DeepFaceLab Can't load saved model

Expected behavior

When running 6) train SAEHD.bat again after having ran it once and saved the model, I would expect it to continue training.

Actual behavior

Throws the following error:

Running trainer.

Choose one of saved models, or enter a name to create a new model.
[r] : rename
[d] : delete

[0] : AubreyGillian - latest
 :
0
Loading AubreyGillian_SAEHD model...

Choose one or several GPU idxs (separated by comma).

[CPU] : CPU
  [0] : GeForce RTX 2060

[0] Which GPU indexes to choose? :
0

Initializing models: 100%|###############################################################| 5/5 [00:12<00:00,  2.43s/it]
Loading samples: 100%|############################################################| 1045/1045 [00:08<00:00, 123.68it/s]
Loading samples: 100%|###############################################################| 617/617 [00:16<00:00, 38.24it/s]
================ Model Summary =================
==                                            ==
==            Model name: AubreyGillian_SAEHD ==
==                                            ==
==     Current iteration: 10368               ==
==                                            ==
==-------------- Model Options ---------------==
==                                            ==
==            resolution: 128                 ==
==             face_type: f                   ==
==     models_opt_on_gpu: True                ==
==                 archi: liae-ud             ==
==               ae_dims: 256                 ==
==                e_dims: 64                  ==
==                d_dims: 64                  ==
==           d_mask_dims: 22                  ==
==       masked_training: True                ==
==       eyes_mouth_prio: False               ==
==           uniform_yaw: False               ==
==             adabelief: True                ==
==            lr_dropout: n                   ==
==           random_warp: True                ==
==       true_face_power: 0.0                 ==
==      face_style_power: 0.0                 ==
==        bg_style_power: 0.0                 ==
==               ct_mode: none                ==
==              clipgrad: True                ==
==              pretrain: False               ==
==       autobackup_hour: 1                   ==
== write_preview_history: False               ==
==           target_iter: 0                   ==
==           random_flip: True                ==
==            batch_size: 20                  ==
==             gan_power: 0.0                 ==
==        gan_patch_size: 16                  ==
==              gan_dims: 16                  ==
==                                            ==
==---------------- Running On ----------------==
==                                            ==
==          Device index: 0                   ==
==                  Name: GeForce RTX 2060    ==
==                  VRAM: 6.00GB              ==
==                                            ==
================================================
Starting. Press "Enter" to stop training and save model.
Error: 2 root error(s) found.
  (0) Resource exhausted: OOM when allocating tensor with shape[512,512,3,3] and type float on /job:localhost/replica:0/task:0/device:GPU:0 by allocator GPU_0_bfc
         [[node Conv2D_12 (defined at C:\Programs\DeepFaceLab_NVIDIA\_internal\DeepFaceLab\core\leras\layers\Conv2D.py:99) ]]
Hint: If you want to see a list of allocated tensors when OOM happens, add report_tensor_allocations_upon_oom to RunOptions for current allocation info.

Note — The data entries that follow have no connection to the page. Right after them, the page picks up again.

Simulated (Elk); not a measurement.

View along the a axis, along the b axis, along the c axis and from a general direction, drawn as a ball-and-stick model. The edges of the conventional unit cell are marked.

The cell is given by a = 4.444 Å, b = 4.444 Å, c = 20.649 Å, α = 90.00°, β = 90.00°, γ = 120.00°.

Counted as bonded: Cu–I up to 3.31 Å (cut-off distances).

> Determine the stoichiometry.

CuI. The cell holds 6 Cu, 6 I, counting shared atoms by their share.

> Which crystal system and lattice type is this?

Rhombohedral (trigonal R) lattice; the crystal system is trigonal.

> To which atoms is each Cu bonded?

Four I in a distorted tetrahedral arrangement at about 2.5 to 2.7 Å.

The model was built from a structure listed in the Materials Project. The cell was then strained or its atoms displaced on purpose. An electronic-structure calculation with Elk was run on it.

         [[concat_39/concat/_809]]
Hint: If you want to see a list of allocated tensors when OOM happens, add report_tensor_allocations_upon_oom to RunOptions for current allocation info.

  (1) Resource exhausted: OOM when allocating tensor with shape[512,512,3,3] and type float on /job:localhost/replica:0/task:0/device:GPU:0 by allocator GPU_0_bfc
         [[node Conv2D_12 (defined at C:\Programs\DeepFaceLab_NVIDIA\_internal\DeepFaceLab\core\leras\layers\Conv2D.py:99) ]]
Hint: If you want to see a list of allocated tensors when OOM happens, add report_tensor_allocations_upon_oom to RunOptions for current allocation info.

0 successful operations.
0 derived errors ignored.

Errors may have originated from an input operation.
Input Source operations connected to node Conv2D_12:
 Pad_12 (defined at C:\Programs\DeepFaceLab_NVIDIA\_internal\DeepFaceLab\core\leras\layers\Conv2D.py:97)
 decoder/res0/conv1/weight/read (defined at C:\Programs\DeepFaceLab_NVIDIA\_internal\DeepFaceLab\core\leras\layers\Conv2D.py:76)

Input Source operations connected to node Conv2D_12:
 Pad_12 (defined at C:\Programs\DeepFaceLab_NVIDIA\_internal\DeepFaceLab\core\leras\layers\Conv2D.py:97)
 decoder/res0/conv1/weight/read (defined at C:\Programs\DeepFaceLab_NVIDIA\_internal\DeepFaceLab\core\leras\layers\Conv2D.py:76)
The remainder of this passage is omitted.